## Gygax Texts, Gygax Confidence Sets

*21 Sep 2022 16:47*

A **Gygax test** of a statistical hypothesis is one which
rejects the null hypothesis with the specified false-positive rate \( \alpha
\), but rejects in a completely random manner, independent of the truth or
falsity of the parameter value. If \( \alpha = 0.05 \), the conventional level
in many fields, this is like saying we reject the null when we roll a 1 on a
twenty-sided die, hence the name.

Given a Gygax test, it's easy to construct a Gygax confidence set. If the parameter space is countable, perform a separate Gygax test for each possible parameter value. (Roll a d20 for every parameter value.) Continuous parameter spaces are slightly more complicated, but we can nonetheless construct Gygax confidence sets (if not necessarily confidence intervals), as I shall explain in parentheses below.

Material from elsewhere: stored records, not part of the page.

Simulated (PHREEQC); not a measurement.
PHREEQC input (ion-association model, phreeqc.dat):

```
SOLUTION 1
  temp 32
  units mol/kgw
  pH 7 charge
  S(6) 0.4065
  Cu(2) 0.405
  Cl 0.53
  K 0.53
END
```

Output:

(If the parameter space is the real line, we need a
continuous-time Markov chain where the two states are
"reject" and "accept", and where the invariant distribution puts probability \(
\alpha \) on "reject". Pick one point on the line, arbitrarily, as the origin,
and draw from the invariant distribution for that point. Then, conditional on
that starting value, move to the right and mark out regions of alternating
acceptance and rejection, following the chain, conditional on that initial
value. Similarly, go to the left *independently* of what we do to the
right of the origin. We have thus ensured that every parameter value on the
line, including the true value, is rejected with probability \( \alpha \).
Extending the construction to higher-dimensional parameter spaces is left as an
exercise in random fields.)

Notice that a Gygax test has exactly the promised "size", or probability of
falsely rejecting the null, viz., \( \alpha \), but the test is also completely
uninformative. (The "power", or probability of correctly detecting the
alternative, is also \( \alpha \).) Similarly, a Gygax confidence set will
contain the true value of the parameter with probability (exactly) \( 1-\alpha
\), i.e., it has correct coverage. Notice also, however, that this confidence
set will not shrink as we get more data --- it's
not consistent. This, I think, tells us
something interesting about the relative importance of a statistical
procedure's getting the error probabilities right versus its converging to the
truth. (Cf.) It
also tells us how little we've accomplished when we've *merely* shown
that our test has the right size, or that our confidence set has the right
coverage.

A word on the name, which is really why I wrote this up. I have been using the expression "Gygax test" in my teaching for many years, but was sure I'd borrowed it from someone, probably some teacher or the other, and forgotten who in my usual way. But I cannot find any appearance for it before my 2012 comment on VanderWeele et al. This raises the uncomfortable possibility that I just made up the name. If anyone can point me to an earlier source, so that I can give credit, I would very much appreciate it. If not, I am prepared to take responsibility.